Born: 23 September 1888, New Zealand
Died: 16 July 1979
Country most active: New Zealand
Also known as: Mary Edith Clarke, Marten Stuart, J. Fiat
This biography has been re-published in full with permission. Licensed by Manatū Taonga Ministry for Culture and Heritage for re-use under the Creative Commons Attribution-NonCommercial 3.0 New Zealand Licence. This biography, written by Lydia Wevers, was first published in the Dictionary of New Zealand Biography in 1998. It was updated in September, 2003.
Mary Edith Clarke was born in Waimate North in the Bay of Islands on 23 September 1888, the daughter of Marsden Clarke, a grazier, and his wife, Frances Emily Stuart. Mary’s great-grandfather, George Clarke, had arrived in the Bay of Islands as one of Samuel Marsden’s lay missionaries in 1824. After the death of Marsden Clarke in 1889, the family went to live in Napier with their maternal grandfather, Edward Stuart, the bishop of Waiapu.
Mary Clarke had an ‘ideal childhood’, she and her sister sketchily supervised by an elderly nurse while their mother earned an income teaching music. Both girls became very good horsewomen. In 1900 Mary was sent as a boarder to Napier Girls’ High School. After two years the Clarke fortunes improved, Frances Clarke gave up music teaching and the family moved to Auckland. Mary attended Auckland Grammar School, where her brother Edward had taken a job as junior master, then went to Auckland University College in 1905 to study English, French and History.
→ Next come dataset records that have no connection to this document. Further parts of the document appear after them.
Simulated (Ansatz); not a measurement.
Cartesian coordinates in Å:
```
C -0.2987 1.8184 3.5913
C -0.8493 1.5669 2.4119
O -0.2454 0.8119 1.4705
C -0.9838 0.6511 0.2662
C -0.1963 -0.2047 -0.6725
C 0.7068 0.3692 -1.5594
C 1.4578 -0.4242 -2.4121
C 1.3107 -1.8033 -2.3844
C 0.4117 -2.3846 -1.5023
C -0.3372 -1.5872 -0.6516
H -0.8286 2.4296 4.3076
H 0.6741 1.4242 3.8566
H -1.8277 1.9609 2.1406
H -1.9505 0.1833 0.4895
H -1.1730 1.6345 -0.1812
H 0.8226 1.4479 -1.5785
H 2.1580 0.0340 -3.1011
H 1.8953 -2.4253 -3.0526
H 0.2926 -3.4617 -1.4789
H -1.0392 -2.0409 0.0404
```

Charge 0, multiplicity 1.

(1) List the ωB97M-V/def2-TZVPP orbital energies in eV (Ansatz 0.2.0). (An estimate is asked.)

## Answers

On graduation Mary Clarke took a job teaching at Gisborne High School, but after hearing she had won the John Tinline Scholarship in English she returned to Auckland in 1910 to study for an MA in English and French, eventually graduating with first-class honours. In 1911 she went teaching at Christchurch Technical College and began a lifelong association with her second cousin Marguerita Mulgan and her husband, Alan. After little more than a year in Christchurch she returned to Auckland to look after her brother, whose wife had just died, and began to study sciences, but soon accepted a position teaching English at Thames High School. At the end of the year she went on holiday with her brother to the South Island where she became possibly the first woman to climb the Remarkables.
In 1913 Frances Clarke, Mary’s elder sister, married David Scott, a farmer; Mary and her mother went to Gisborne to stay with her. Mary met David’s brother Walter, whom she married at Te Karaka on 12 October 1914. Immediately after their marriage the Scotts moved to a backblocks sheep farm, Strathallan, on the slopes of Pirongia Mountain in the King Country. They were joined shortly afterwards on the next-door farm by Frances and David Scott.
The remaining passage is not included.